I would like to take a few moments to share a few words about things that have been on my mind as of late.
First, I have come to believe that drama for the sake of drama is a waste of valuable time and energy unless it is put onstage. I've been reading and experiencing a lot of drama lately that seems to exsist for no other reason than to simply stir the pot. Teenagers do this because they honestly feel they have nothing better to do. Adults do this to feel some semblence of control and belonging. Neither actually happen and both are a waste of time and energy. Why bother?
Seriously, going out to pick a fight or even being passive aggressive in the hopes a fight will break out and you can jump in.... it's just stupid. That being said, having a disagreement is bound to happen. Passions and beliefs flare and cause lots of things to be said. But if you can express them and then release them, it's the best step. Sometimes the other party( or parties) involved will be reluctant or even downright refuse to let it go. Just say "oh well" and walk away. That is now their issue and not yours.
Of course, this can all be easier said than done.
Second, why do some people insist on bothering me about being friends with them when I am clearly not interested? Allow me to ellaborate.
My first love, let's call him R, was my boyfriend in college. We dated for 2 1/2 years. We had talked about marriage. We did things that serious couples do. Then his mommy told him he could do better and so he dumped me over the phone on Christmas Eve. I went batshit for the next 6 months. Seriously, I plead insanity. We tried to be friends. I got jealous and cranky. We tried being friends with benefits. I was fine for a while, then got jealous and cranky when he decided it was OK to boink a new girlfriend and an old one at the same time. Then we tried being just friends and I did the whole "la la la, we're just casual friends and i can act like you mean nothing to me, out of sight out of mind" thing. Then, in the middle of that phase, I realized something. I didn't like this person. If we hadn't have dated, this would not have been someone I'd have made friends with. I disliked him. I still dislike him. He acts holier than thou towards me because he is 9 months older and because he graduated college a whole year ahead of me. He listens to his mother and not to himself. I would NEVER have picked him to be a close friend.
So, why did I feel obligated to attempt friendship with him now? Why? The relationship was ended and sour at that.... so friendship is not necessary. So, I told him I didn't like who I became when I was around him. I told him I did not want to speak to him or see him ever again.
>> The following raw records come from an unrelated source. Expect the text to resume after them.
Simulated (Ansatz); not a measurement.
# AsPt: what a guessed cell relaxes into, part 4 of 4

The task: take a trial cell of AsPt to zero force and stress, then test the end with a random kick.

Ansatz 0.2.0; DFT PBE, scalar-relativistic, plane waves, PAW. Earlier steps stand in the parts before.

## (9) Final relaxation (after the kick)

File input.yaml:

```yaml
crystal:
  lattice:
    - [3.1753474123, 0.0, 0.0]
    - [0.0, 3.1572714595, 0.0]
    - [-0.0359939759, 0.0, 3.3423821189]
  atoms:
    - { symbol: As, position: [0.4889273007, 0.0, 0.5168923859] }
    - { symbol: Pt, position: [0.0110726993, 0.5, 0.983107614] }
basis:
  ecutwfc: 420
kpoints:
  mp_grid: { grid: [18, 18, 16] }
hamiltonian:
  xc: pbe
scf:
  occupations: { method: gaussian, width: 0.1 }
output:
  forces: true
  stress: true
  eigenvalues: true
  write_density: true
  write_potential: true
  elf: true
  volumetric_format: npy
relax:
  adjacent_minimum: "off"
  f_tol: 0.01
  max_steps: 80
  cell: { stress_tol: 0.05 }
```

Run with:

And yet... the douchebag has repeatedly attempted to friend me on Facebook.... 7 TIMES. I reject his request everytime. He even wrote me an email asking why we can't act like adults and talk and catch up. Because.... I DON'T LIKE YOU. Not even a little. And I tend to avoid people I don't care for so as not to cause drama for the sake of drama.
He calls this childish. Fine. Call it what you like... I just think it is necessary to stay the hell away from you.
That's what's been on my mind today.